On Sat, Sep 13, 2025 at 3:48 AM Robert Haas <[email protected]> wrote:
> On Fri, Sep 12, 2025 at 5:34 AM Richard Guo <[email protected]> wrote:
> > I really like this idea.  Currently, aggtransspace represents an
> > estimate of the transition state size provided by the aggregate
> > definition.  If it's set to zero, a default estimate based on the
> > state data type is used.  Negative values currently have no defined
> > meaning.  I think it makes perfect sense to reuse this field so that
> > a negative value indicates that the transition state data can grow
> > unboundedly in size.
> >
> > Attached 0002 implements this idea.  It requires fewer code changes
> > than I expected.  This is mainly because that our current code uses
> > aggtransspace in such a way that if it's a positive value, that value
> > is used as it's provided by the aggregate definition; otherwise, some
> > heuristics are applied to estimate the size.  For the aggregates that
> > accumulate input rows (e.g., array_agg, string_agg), I don't currently
> > have a better heuristic for estimating their size, so I've chosen to
> > keep the current logic.  This won't regress anything in estimating
> > transition state data size.

> This might be OK, but it's not what I was suggesting: I was suggesting
> trying to do a calculation like space_used = -aggtransspace *
> rowcount, not just using a <0 value as a sentinel.

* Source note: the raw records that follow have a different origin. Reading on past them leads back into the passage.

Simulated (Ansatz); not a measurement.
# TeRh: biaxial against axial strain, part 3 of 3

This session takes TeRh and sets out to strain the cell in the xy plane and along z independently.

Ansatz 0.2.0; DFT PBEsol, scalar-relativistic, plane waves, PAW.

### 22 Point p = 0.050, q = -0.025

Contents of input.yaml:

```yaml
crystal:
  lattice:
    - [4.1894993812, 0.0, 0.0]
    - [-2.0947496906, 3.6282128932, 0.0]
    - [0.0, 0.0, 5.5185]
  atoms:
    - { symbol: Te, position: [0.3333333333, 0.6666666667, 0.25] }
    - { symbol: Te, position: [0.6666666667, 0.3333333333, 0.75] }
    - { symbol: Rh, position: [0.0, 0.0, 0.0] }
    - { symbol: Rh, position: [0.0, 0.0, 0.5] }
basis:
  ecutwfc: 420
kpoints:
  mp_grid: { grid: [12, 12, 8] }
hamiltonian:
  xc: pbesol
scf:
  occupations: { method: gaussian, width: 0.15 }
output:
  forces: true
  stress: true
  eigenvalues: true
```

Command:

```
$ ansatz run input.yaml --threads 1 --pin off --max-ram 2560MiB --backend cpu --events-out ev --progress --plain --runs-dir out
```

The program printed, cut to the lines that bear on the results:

I've considered your suggestion, but I'm not sure I'll adopt it in the
end.  Here's why:

1) At the point where we check whether any aggregates might pose a
risk of excessive memory usage during partial aggregation, row count
information is not yet available.  You could argue that we could
reorganize the logic to perform this check after we've had the row
count, but that seems quite tricky.  If I understand correctly, the
"rowcount" in this context actually means the number of rows within
one partial group.  That would require us to first decide on the
grouping expressions for the partial aggregation, then compute the
group row counts, then estimate space usage, and only then decide
whether memory usage is excessive and fall back.  This would come
quite late in planning and adds nontrivial overhead, compared to the
current approach which checks at the very beginning.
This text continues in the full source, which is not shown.